Robin Powell: Hello there. We’re often hearing in the media about emerging industries that seem to offer exciting opportunities for investors. Right now, for instance, there’s plenty of discussion around driverless cars and 3D printing.
But how wise is it to invest heavily in these sorts of areas? Stock market historian Professor Elroy Dimson advises caution, citing as an example automobiles at the start of the last century.
Professor Elroy Dimson: Should you have invested in automobiles? Well, most people would have chosen the wrong automobile company - most of them went bankrupt. One of the problems with identifying winning sectors is that it’s extremely difficult to tell which ones will do well and which ones will do badly, especially if you’re a long-term investor.
RP: So, you shouldn’t get over-excited about emerging industries. Nor should you, according to Professor Dimson, avoid industries that appear to be on the decline.
ED: Railroads turn out to be overtaken in the middle of the 20th century by airlines and trucking, and also shipping. But by the time we’d passed through the bankruptcy of the American railroad system with the Penn Central collapse in the 1960s, if we ran all the way through to 2015, it turns out that the best-performing transportation industry was the railway system. So it can be the case that you buy into a tired industry, and one which appears to have fewer growth prospects, but if you buy at the right price, there may, in the end, be a worthwhile return
RP: The evidence then is clear. Whatever the forecasters might say, rotating between different sectors of the economy is a bad idea. The best policy is to stay widely diversified — not just across industries, but also different regions of the world.
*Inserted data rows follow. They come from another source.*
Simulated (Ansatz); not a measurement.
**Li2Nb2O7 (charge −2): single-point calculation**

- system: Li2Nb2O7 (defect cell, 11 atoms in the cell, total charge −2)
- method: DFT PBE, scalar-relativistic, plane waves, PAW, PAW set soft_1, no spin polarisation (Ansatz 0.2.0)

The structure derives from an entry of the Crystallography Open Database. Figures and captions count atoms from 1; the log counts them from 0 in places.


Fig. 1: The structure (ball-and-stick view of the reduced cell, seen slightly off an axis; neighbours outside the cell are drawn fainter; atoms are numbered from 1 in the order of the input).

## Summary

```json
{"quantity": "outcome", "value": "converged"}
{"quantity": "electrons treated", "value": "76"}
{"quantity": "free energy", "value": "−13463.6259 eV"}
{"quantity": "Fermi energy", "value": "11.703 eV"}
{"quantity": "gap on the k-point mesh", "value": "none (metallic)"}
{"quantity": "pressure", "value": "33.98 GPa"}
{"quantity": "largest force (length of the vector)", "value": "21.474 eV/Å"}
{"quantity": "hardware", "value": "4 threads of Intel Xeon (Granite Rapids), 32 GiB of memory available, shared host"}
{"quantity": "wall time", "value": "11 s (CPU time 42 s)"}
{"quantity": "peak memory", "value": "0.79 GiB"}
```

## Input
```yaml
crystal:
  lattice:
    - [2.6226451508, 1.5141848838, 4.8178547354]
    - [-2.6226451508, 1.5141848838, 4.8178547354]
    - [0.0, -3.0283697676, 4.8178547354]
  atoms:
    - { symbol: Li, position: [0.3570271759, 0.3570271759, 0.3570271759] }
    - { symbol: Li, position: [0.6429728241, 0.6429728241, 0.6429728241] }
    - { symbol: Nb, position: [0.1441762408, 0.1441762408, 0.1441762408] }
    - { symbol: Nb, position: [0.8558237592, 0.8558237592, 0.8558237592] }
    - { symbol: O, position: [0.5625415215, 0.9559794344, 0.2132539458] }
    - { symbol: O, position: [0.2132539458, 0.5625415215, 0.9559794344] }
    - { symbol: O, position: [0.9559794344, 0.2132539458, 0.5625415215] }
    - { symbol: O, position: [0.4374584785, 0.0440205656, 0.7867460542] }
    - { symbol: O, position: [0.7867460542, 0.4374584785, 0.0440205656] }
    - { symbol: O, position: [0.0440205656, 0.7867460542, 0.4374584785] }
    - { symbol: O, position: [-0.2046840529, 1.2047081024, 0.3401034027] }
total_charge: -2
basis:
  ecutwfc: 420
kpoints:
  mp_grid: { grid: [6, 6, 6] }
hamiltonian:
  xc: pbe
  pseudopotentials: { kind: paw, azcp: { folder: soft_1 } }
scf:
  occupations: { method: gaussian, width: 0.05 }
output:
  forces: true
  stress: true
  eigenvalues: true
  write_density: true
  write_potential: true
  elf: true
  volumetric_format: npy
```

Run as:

ED: The story sounds as though it’s about diversifying across lots of different companies and lots of different sectors, but there are many countries, where the number of industry sectors is extremely small, three or fewer. And so in those cases, an attempt to diversify across industries itself is very difficult unless you diversify globally, so as soon as you think about diversifying across different types of companies, for the global investor, or for any investor that’s in a small market, you’re forced to think about investing internationally.
RP: Thank you, as ever, to Professor Dimson, for those insights — and to you, for watching.